Hi Christopher,
Running a Django development site on a 'real' web server like nginx is a bit non-standard, so there are a few hoops to jump through if you're going that route instead of ./manage.py runserver.
Normally, runserver would add in some extra logic to serve your static files from a consistent URL (specified by STATIC_URL, usually '/static/') even though the files themselves are located in various app-specific locations. To include this logic when you're not using runserver, add in one of the code snippets detailed here:
https://docs.djangoproject.com/en/1.7/ref/contrib/staticfiles/#static-file-development-view
However, be aware that this isn't suitable for production use. In production, you would run './manage.py collectstatic' to copy all of the static files to the location specified by STATIC_ROOT (usually 'static/' at the top-level of your project) - essentially what you're doing manually at the moment - and set up nginx to serve the '/static' URL from there.

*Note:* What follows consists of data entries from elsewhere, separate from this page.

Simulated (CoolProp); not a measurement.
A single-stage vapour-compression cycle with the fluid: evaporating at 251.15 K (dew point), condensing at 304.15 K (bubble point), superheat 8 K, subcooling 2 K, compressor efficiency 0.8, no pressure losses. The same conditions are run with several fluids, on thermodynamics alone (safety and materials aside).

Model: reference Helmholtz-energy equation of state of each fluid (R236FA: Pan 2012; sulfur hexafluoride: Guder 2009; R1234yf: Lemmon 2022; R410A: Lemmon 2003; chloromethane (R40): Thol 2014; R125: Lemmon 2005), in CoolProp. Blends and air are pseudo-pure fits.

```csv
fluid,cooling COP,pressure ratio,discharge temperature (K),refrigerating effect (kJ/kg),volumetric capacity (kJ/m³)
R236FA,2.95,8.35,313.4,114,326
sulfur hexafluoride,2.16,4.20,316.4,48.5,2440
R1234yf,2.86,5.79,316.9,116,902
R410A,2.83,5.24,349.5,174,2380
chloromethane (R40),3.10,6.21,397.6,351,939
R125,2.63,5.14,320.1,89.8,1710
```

(For Wagtail's own apps, there's an extra step in the chain: we use Django Compressor <
http://django-compressor.readthedocs.org> to compile SASS to CSS, and - when DEBUG is False only - compress the CSS/JS into a single file. You probably don't need to worry about that detail right now - it just means that Wagtail's CSS ends up in the 'CACHE' directory under STATIC_ROOT, where it should be picked up by one of the mechanisms above.)